At the forefront they're a hardcore band owing little to their Orange County roots; they could well be from another era, conjured the spirit of "Bohemian" bred Queen, borrowing a handful of VH "1" vocal harmonies, soaked up a little Scandinavian black light, then landed somewhere between the Windy City and Necropolis to produce a remarkably tight record that transcends genre-specific boundaries… right, right, old hat, but alas, this is no ordinary HC/punk/emo-core show project bloated on broken engagements and systemic breakdowns.
Rendering lightning fast riffs as quickly as they'll render useless a metronome, AS, the powers of punk yet united, power through classic Euro-metal entrapments and black soul aggression where if you blink twice, you're already lost.

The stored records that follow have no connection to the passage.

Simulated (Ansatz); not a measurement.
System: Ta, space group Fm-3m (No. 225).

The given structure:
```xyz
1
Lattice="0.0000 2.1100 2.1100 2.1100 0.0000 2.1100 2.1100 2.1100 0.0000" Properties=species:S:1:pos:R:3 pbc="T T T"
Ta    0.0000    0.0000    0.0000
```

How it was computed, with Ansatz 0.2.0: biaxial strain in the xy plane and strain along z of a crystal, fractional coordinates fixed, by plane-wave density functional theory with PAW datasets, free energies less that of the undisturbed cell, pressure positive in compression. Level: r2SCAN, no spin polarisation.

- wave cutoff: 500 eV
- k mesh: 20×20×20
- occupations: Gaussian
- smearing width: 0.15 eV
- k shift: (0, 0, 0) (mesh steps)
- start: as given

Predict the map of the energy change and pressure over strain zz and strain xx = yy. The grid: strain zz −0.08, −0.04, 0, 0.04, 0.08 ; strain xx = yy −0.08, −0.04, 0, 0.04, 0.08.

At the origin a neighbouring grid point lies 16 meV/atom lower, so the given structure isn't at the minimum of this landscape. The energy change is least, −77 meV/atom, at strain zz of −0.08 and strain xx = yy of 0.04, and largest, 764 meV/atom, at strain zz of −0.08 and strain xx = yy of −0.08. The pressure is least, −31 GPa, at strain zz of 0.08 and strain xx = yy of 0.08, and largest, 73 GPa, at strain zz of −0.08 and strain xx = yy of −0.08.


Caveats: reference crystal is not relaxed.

From the aesthetic doom of the foreboding "To End The Rapture," the enraged and ethereal "Darkness Surrounding," to the meticulously percussive arena-rock flicker of "Warmness On The Soul," there's no stone left unturned in a traditionally hard rock sense. They've got it all covered, and what little they don't, they hide with well-blended sloppiness.
If you combined the likes of The Babylon Whores, Bad Religion, Fall Silent, Earache and Revelation Records, blitzed through Caviar-era Priest, you'd still fall short… but it'd be a good place to begin.